The way in which presidential elections are decided in the United States is not based on a nation-wide popular vote, but on electoral points deriving from State-based popular votes. Specifically, there are 538 electoral votes distributed across all 50 States (and the District of Columbia) based on their populations in relation to the others. When a candidate wins the popular vote of a State, the State’s proportional electoral college votes are accredited to the candidate who won (ex: Donald Trump wins the popular vote of Texas; Texas’ 38 electoral votes are assigned to Donald Trump. This occurs for every State and the first candidate to reach 270 electoral college votes wins the presidency.) When the electoral college contradicts the nation-wide popular vote, objections arise; specifically due to the fact that the United States is (a variation of) a democracy.

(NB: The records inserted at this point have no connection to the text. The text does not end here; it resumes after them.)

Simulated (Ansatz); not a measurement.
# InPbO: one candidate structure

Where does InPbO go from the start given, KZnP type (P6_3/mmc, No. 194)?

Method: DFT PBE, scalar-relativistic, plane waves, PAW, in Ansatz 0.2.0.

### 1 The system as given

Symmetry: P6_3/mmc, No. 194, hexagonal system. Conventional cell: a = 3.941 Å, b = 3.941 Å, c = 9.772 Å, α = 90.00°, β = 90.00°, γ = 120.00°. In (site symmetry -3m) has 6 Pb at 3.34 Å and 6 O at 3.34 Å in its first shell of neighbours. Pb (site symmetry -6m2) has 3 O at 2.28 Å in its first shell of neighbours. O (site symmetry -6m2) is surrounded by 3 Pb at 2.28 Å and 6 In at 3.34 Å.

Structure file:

Since the last United States presidential election, the debate surrounding the electoral college was reignited. Donald Trump earned 305 electoral votes with only 46% of the nation-wide popular vote (62 million votes). Hillary Clinton acquired 227 electoral college votes, but won 48% of the nation-wide popular vote (65 million votes). Debates and protests about the format of the system ensued from the conceptualization that citizens’ votes do not actually have meaning. However, this is not a common occurrence; and in fact, this has only happened five times in the United States’ 243-year history.
The electoral college was designed by the founding fathers to prevent the uneducated/easily deceived voters from being allured by persuasive tyrannies and factions. By balancing the voting power among States, basing it on their populations, the framers created a protection against one of the most intricate democratic complexities: majority rule. The electoral college was carefully designed with the acknowledgment that voters from different regions of the country have different needs and ideologies. If nation-wide popular vote was the established voting method, most of the country would not be involved in selecting the president. Candidates could restrict their campaign to areas with large populations, neglecting the needs of citizens from sparse communities.
Although the electoral college has been reliably functioning, there are well-established negatives that co-exist with the system. The electoral college places too much emphasis on swing-state elections. Public Broadcasting Service reported that in 2016, Hillary Clinton and Donald Trump made more than 90% of their campaign stops in just eleven swing-states which decided the election. In addition, the system neglects the will of the people. With a population of 327 million, only 538 people who make up the electoral college actually vote for the president in a winner-takes-all scenario.
Although the system has been facing strong pushback since the Trump election in 2016, it is unlikely that the electoral college will ever be abolished due to the fact that a super majority is needed for its abolishment. Because the electoral college is a Constitutional Amendment (enumerated in Article II which pertains to the election of the Executive branch), 2/3rds of Congress (or 356/535 members), plus 38/50 states, would have to vote for the system’s annulment. Given the polarization that characterizes the American political system, and the reality that such elimination debates resurface when a party loses (assuming the winning party understands their victory resulted from the electoral college, prompting them to become advocates) the likelihood of the 2/3rds of States and representatives joining together to abolish the electoral college seems impossible.
There is an 8.62% chance that the winner of the 2020 election will be victorious without the nation-wide popular vote; odds that seem implausible. However, if Donald Trump manages to be reelected by replicable means as of 2016, it can be guaranteed that the electoral college will face the largest backlash ever experienced since its inception.